Chapter 22, Problem 57AP

Interpretation Introduction

Interpretation:

The standard Gibbs free energy and the equilibrium constant for the given reaction are to be calculated from the standard reduction potential.

Concept introduction:

The change in free energy is called Gibbs free energy and is denoted as $\Delta G^o$.

If $\Delta G^o$ is negative, it indicates that the electrical work has been done by the system on the surroundings and if it is positive then it means the electrical work has been done on the system by the surroundings.

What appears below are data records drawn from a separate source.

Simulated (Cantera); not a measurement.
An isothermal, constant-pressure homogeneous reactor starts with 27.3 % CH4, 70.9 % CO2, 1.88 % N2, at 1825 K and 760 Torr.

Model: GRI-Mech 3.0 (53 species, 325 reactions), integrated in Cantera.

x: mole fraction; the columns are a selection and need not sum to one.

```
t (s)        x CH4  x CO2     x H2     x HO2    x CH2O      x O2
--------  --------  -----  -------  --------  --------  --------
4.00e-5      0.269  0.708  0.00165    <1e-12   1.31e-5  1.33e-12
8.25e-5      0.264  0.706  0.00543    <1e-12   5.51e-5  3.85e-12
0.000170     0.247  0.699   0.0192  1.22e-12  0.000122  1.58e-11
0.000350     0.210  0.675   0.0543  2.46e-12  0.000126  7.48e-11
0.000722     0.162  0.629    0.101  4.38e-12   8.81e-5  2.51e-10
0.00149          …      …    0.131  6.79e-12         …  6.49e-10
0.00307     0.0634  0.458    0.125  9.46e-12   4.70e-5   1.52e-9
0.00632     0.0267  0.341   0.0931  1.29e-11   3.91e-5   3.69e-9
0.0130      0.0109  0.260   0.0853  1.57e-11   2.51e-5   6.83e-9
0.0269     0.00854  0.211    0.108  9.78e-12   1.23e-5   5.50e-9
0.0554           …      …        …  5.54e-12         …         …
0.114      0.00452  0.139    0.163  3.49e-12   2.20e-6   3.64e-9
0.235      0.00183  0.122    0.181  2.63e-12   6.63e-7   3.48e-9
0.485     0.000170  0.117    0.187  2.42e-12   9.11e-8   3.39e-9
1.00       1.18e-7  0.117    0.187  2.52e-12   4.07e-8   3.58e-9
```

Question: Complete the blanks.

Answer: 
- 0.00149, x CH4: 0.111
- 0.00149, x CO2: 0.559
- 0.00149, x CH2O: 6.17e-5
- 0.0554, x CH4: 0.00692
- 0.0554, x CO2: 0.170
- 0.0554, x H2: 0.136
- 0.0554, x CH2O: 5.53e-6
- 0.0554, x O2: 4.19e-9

The standard cell potential can be calculated by the expression as: $E_{cell}^o=E_{Cathode}^o-E_{Anode}^o$

The standard Gibbs free energy change is calculated by the expression as:

$\Delta G^o=-n\text{F}{E}_{cell}^o$

Here, $n$ is the moles of electrons are transferred per mole of reaction, $\Delta G^o$ is the standard Gibbs free energy change, $E_{cell}^o$ is the standard cell potential, and $\text{F}$ is the Faraday’s constant.

The equilibrium constant is calculated by the expression as:

$E_{cell}^o=\frac{0.0592}{n}\log \left(\text{K}\right)$

The relation between free energy change and standard free energy change is as:

$\Delta G=\Delta G^{\text{o}}+\text{R}T\ln Q$

Here, $\Delta G$ is free energy change, $\Delta G^o$ is standard free energy change, $Q$ is the reaction quotient, $\text{R}$ is the gas constant, and $T$ is the temperature.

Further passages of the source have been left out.